She was funny. Sigh. I think she complained about us still being there. I think she told me she didn’t like me. I can’t remember what else she said now, but she and I had a good chat. Culminating in me gazing left to look at her obvious gaze drilling into my back. There she was pursing her lips at me. So, I pursed my lips at her. And then without missing a beat, her timing was impeccable, she said, “Don’t you think I am going to kiss those lips.”

“Really,” I said, being someone who is used to being kissed, “Not a chance?”

“Not a chance,” exclaimed Joan.

“I’m disappointed,” I said. “I was just puckering up.”

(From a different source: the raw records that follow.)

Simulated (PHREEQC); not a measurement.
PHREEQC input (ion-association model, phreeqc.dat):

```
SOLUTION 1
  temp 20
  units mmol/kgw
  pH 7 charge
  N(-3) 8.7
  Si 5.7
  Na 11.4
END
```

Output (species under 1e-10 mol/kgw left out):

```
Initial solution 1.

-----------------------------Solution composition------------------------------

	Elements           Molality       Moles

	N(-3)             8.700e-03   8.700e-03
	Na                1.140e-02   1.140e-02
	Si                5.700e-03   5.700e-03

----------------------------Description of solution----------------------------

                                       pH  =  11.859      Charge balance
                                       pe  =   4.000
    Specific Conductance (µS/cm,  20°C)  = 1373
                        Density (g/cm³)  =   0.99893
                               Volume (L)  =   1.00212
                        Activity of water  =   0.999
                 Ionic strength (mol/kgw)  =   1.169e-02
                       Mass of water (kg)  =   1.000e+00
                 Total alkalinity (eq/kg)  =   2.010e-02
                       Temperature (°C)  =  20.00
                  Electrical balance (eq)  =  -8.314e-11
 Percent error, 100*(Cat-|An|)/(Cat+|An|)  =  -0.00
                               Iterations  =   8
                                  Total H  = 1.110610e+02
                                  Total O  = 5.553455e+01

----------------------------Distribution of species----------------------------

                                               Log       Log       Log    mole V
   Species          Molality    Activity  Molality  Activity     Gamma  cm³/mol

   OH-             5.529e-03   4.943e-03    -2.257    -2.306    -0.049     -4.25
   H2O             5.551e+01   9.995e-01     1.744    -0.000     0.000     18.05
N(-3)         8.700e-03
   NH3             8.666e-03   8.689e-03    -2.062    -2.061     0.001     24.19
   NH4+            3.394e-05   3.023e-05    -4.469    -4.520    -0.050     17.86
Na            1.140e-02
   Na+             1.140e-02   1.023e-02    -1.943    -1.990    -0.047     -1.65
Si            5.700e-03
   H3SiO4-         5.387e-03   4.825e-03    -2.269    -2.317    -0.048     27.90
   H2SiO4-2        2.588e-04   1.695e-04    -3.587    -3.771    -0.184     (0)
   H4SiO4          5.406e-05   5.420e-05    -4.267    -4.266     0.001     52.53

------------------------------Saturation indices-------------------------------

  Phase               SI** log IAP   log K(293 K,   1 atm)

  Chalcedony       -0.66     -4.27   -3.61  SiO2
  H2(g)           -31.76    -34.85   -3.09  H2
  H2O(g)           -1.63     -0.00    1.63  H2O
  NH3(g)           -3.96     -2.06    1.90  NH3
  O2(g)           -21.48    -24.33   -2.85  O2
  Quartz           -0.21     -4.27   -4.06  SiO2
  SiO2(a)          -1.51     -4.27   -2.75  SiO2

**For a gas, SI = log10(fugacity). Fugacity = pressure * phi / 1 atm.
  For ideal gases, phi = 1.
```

“In your dreams,” said Jean. She laughed that can-you-believe-this-kind-of-talk laugh.


Sunday, October 05, 2014

Two Fat Queens

We walked into the city and ate Ramon at the newest and latest place in town. Said by some, to be the best Ramon in Melbourne. We queued on Russell Street on the broken footpath, between two exits for car parks, still, the sun was shining. They open at midday, there was already a queue by 12.05. We queued up for about half an hour. Sam thought it was a huge joke that he got me to queue up for food in Melbourne, a thing that I always say I will never do.
When we got in, we were sitting facing a wall on a wall table with stools. They had clearly been cleaning carefully after people had eaten, there were still two places next to us. There wasn’t much room, however.

“I hope they aren’t going to put those two fat queens here,” I said pointing to the two spare stools. Completely forgetting that the two fat queens were in front of us in the queue. I said it as I gazed out over the cafĂ©, you know as you do when you first get somewhere. You look around. I said it as I looked directly at the two fat queens sitting at the table behind us.  
 Well, kind of next to us. I was vague, I don’t know why? Hands in the air? But I didn’t see them.    

I looked back at Sam.

He was wincing.

The penny dropped. “It was the down syndrome guy and his girlfriend who was behind us in the queue,” wasn’t it?”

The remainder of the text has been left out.